Friday, 18 May 2018

See how Joe manages after only 1 week without any human contact



Sadly this is becoming an all too familiar situation for young and old alike. Working longer hours, the break down of nuclear and extended families, lack of job security, fragmented communities, physical illness and disability, divorce, old age, mental illness, and the list goes on. All or any of these can contribute to the feeling that we no longer have meaningful relationships or contact with relatives or indeed new friends. Whatever the reasons, it is clear to me from Joe’s expression part way through this short film, that loneliness hurts, the pain is unmistakeable.

There is a distinct difference in my experience between loneliness and solitude. For me, one is enforced and the other a conscious choice. I’d like to think that being alone is, as psychiatrist Anthony Storr believes “a sign of maturity” and in terms of creativity and personal development I tend to agree. Storr cites solitary geniuses like Goya, Beethoven, Henry James, Wittgenstein, Beatrix Potter and Kipling as examples of those who’s work may well have depended on a certain lack of social connectedness, for some of us however this state can have serious effects on our mental and physical health without the resulting production of great works of art, philosophy or scientific breakthroughs.
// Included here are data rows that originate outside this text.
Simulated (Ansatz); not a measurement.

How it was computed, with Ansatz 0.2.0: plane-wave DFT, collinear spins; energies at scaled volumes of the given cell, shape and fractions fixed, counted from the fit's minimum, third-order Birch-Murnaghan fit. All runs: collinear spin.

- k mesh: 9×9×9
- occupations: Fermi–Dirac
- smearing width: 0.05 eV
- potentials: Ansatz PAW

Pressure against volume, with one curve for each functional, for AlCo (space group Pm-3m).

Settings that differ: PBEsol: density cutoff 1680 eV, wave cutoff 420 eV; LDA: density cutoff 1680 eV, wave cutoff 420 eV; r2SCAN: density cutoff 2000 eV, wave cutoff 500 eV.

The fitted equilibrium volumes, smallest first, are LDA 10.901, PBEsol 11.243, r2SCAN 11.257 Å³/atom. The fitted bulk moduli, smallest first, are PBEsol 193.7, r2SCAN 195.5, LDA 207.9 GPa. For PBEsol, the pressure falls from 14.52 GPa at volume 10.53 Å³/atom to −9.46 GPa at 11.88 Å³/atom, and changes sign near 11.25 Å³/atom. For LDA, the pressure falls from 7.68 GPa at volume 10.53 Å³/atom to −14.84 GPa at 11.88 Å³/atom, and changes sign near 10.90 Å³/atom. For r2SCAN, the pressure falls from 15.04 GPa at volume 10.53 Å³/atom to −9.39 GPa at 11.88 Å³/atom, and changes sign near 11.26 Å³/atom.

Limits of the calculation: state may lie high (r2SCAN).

For us ‘mere mortals’ loneliness can be, as the broadcaster Joan Bakewell so clearly puts it “an inner, gnawing pain born of circumstance and inertia, verging on despair. There is a higher risk the older you get, and no one talks about it.”

Loneliness is certainly not a personal failing. I believe attitudes can change and isolation can be put to good use, but I also believe that for those of us that crave real connection in an increasingly virtual world, there is much we can do, and much to talk about. Taking control of our own lives and interactions seems obvious, but is it that easy to do?

Let’s start to explore the options here over the next few weeks. Remember you really are not alone, as current statistics show there are a huge number of us in this position, but it can often seem impossible to reach out, to make connections and meaningful ones at that. I am hoping that the development of the website notaloneuk.com will address how we as I individuals can alter or make more of the isolated circumstances we find ourselves in. I have a vision for an online space that encourages real connections, a chatting, mapping, learning, and creating meeting place. I am not yet sure what is technically possible, or safe, with all the data controls we will be restricted by, so if anyone reading this has any insight as to what could be possible on the internet or as an app, please do leave a comment or email me at jodagless1966@gmail.com

In the meantime, don’t forget books and nature and music and humour and creativity and, above all, compassion for yourself and others.

You are not alone.


Saturday, 12 May 2018

Is making friends easier than eating chocolate?

This is so beautiful and brought tears to my eyes. I haven’t written here for a while but am feeling reignited by this film from Be More Us about trying to do something about the lonely situation many of us are, or may be, finding ourselves in at some point in our lives, for whatever reasons.

I will be explaining soon, a little bit more about some of the ideas I have for a space online where together we can start to tackle this loneliness epidemic. I am certainly no web genius, so although there are many seeds of ideas in my mind right now, I’m not yet sure what is actually possible, virtually, if you catch my drift, so am hoping to start conversations here about how to develop a website that brings people together. A space that is safe yet open, confidential but public, practical yet fulfils all the dreams I have about connection in life.